Interior partition wall 14 is ordinarily located along the center axis of the bottom wall, i.e. equidistant from the opposite side walls 12. The height or vertical extent of the partition wall can vary, as one will see by comparing FIGS. 2 and 3, for example. In the embodiment of FIG. 2, the free end of partition wall 14 is generally coterminous with the upper edges of opposite side walls 12; it could possibly extend above the edges of the side walls but this is normally less desirable. If partition wall 14 projects significantly above the upper edges of side walls 12, it causes some separation of adjacent regions of the two plates, the area of which separation increases as the exposed length of the partition wall increases. Such separation reduces the overall frictional engagement of the flexed plates for the advertising matter held therebetween and hence increases the chance of the advertising matter slipping out of its intended position. Some separation could certainly be tolerated, as indicated in the FIG. 1 embodiment, the degree of which will depend on such factors as the elastic properties of the plates, the selected angle of flexure, the roughness of the surface of the advertising matter, etc.
In the embodiment of FIG. 3, partition wall 14 terminates below the upper edges of side walls 12 which maximizes the total area of contact of the flexed plates and their grip upon the advertising matter. The effective height of partition wall 14 can perhaps be reduced to about 1/2 that of the side walls or possibly even less, provided that the shortened partition and the guide surfaces thereon effectively define the two channels. It will be appreciated that as the height of partition wall 12 is reduced, the risk of the lower margin of a plate finding its way into the wrong channel when being introduced therein is slightly increased.
Depending upon the height or vertical extent of interior partition wall 14, channels C1, C2 are either separated slightly at their upper ends (as well as at their lower ends) (FIG. 2) or merge together over an upper region (FIG. 3).

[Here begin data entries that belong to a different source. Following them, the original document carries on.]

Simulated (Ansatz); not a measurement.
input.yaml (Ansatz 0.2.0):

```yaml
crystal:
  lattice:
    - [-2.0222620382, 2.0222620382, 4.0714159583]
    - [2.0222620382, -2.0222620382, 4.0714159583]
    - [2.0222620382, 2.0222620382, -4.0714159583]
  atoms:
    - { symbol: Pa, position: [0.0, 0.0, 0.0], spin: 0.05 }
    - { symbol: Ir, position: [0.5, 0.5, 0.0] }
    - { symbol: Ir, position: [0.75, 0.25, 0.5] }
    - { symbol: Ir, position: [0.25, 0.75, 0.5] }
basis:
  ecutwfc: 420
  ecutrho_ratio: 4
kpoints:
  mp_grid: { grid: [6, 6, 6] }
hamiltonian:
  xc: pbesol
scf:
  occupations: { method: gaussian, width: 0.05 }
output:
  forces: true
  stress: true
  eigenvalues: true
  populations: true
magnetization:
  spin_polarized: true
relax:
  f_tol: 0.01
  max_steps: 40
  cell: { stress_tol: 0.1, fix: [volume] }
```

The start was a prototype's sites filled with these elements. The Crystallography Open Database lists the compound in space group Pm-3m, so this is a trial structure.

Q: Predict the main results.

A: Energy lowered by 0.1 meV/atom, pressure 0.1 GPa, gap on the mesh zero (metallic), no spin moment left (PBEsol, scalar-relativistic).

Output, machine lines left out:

The desired vertical inclination of channels C1, C2 can be achieved by different structural ways, which in general have the common characteristic of providing of guiding surfaces on the inner faces of side wall 12, 12', as at 20, 20', and on the opposite faces of partition wall 14, as at 22, 22', which surfaces have the selected inclination. The guiding surfaces can be continuous from bottom to top but because of the natural stiffness of the plates, the guiding surfaces can equally well be discontinuous or partial in the height or vertical extent of the channels provided the necessary degree of contact with the plate lower margins is preserved. The latter option is especially appropriate for the lower regions of both the side walls, as suggested in the embodiment of FIG. 2, and the interior partition, as seen in all embodiments.
This option allows for considerable variation in the overall cross-sectional or transverse shape of the base B. On the one hand, the base as a whole can have a generally triangular cross-section with the side walls inclined at the desired slight angle, or at an increasing slight angle, over virtually their entire vertical extent (see FIG. 4). On the other hand, the base can have a more or less square exterior contour (not shown) with side walls of increasing thickness from bottom to top to impart the desired inclination to their inner faces.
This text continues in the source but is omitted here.